Over a million developers have joined DZone.
{{announcement.body}}
{{announcement.title}}

Schema Migration for Databases

DZone's Guide to

Schema Migration for Databases

You should use change management tools to maintain your database schema. There are great open-source SCM tools available to make your life easier, especially when you're using CI.

· Database Zone
Free Resource

Running out of memory? Learn how Redis Enterprise enables large dataset analysis with the highest throughput and lowest latency while reducing costs over 75%! 

This article is featured in the new DZone Guide to Databases. Get your free copy for more insightful articles, industry statistics, and more!

It is generally accepted that you should always use proper version control when developing software. Why wouldn’t you do the same with your database changes?

The question is, how do you manage changes to the database? The quick answer is, “write .sql scripts and check them into the version control system.” As usual, things aren’t always as simple as they first seem. Maintaining “build from scratch” scripts in version control is easy enough, but what do you do when you need to modify an existing database object?

The Hard Way

One method I’ve used in the past is to maintain two sets of scripts, each set in a different directory: one for new installations and one for upgrades.

New Installation Scripts

In this directory, I have scripts for creating database objects. I prefer to have a single script handle a single object such as a table, view, or stored procedure. I also include separate scripts that will populate the default data in the master tables.

Upgrade From Version X to Y

In this directory are the scripts that will alter the database objects, upgrading them from one version to the next.When needed, this will include any data migration scripts.

In both directories, there is a master script that runs the change scripts in the correct order. Each script should contain validation logic to ensure they only run when they are supposed to and they raise any errors if something goes wrong.

While this approach can work, it’s not perfect and there are some problems that are difficult to address.

  • How sure can we be that everything ran?

  • If there’s a problem somewhere in the process, how do we rollback the changes?

  • Can I run some scripts only for testing and not in production?

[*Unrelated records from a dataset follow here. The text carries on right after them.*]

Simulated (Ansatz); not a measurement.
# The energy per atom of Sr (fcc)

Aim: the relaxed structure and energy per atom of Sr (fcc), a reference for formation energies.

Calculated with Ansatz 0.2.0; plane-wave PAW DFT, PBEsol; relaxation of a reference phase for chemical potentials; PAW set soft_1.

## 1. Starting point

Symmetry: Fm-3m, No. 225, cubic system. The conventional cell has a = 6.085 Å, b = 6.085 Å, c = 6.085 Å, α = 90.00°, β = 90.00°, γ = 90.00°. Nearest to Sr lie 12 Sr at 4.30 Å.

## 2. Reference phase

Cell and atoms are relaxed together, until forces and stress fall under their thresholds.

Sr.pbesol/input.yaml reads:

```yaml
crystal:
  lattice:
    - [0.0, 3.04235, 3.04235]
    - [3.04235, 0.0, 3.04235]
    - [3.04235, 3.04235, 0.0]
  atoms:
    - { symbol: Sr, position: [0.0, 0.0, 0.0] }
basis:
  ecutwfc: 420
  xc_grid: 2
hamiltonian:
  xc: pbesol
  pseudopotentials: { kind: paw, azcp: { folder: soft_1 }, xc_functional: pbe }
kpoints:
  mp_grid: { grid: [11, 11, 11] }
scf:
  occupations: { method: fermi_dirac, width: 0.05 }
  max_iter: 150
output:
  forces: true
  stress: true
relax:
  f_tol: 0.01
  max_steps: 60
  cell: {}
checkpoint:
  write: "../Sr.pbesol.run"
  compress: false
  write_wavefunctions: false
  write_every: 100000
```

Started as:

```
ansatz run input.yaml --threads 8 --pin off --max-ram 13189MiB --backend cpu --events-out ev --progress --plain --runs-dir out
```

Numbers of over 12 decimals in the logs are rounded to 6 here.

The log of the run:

Each of these problems has the same answer: Write more scripts.

Use a Schema Change Management (SCM) Tool Instead

Typically, an SCM (sometimes called a migration tool) will function like a combination of “the hard way” directories above. Every change you make is defined in a change log. You’ll start with the very first “create table” changelog and add a new changelog for all changes made from then on, such as adding or dropping a column, index, or constraint. The SCM tool will keep track of what has or hasn’t been run and implement only the new changes. If you’re doing a brand-new install, it will start at the beginning and run them all.

There are a lot of great SCM tools available, and many of them are open source.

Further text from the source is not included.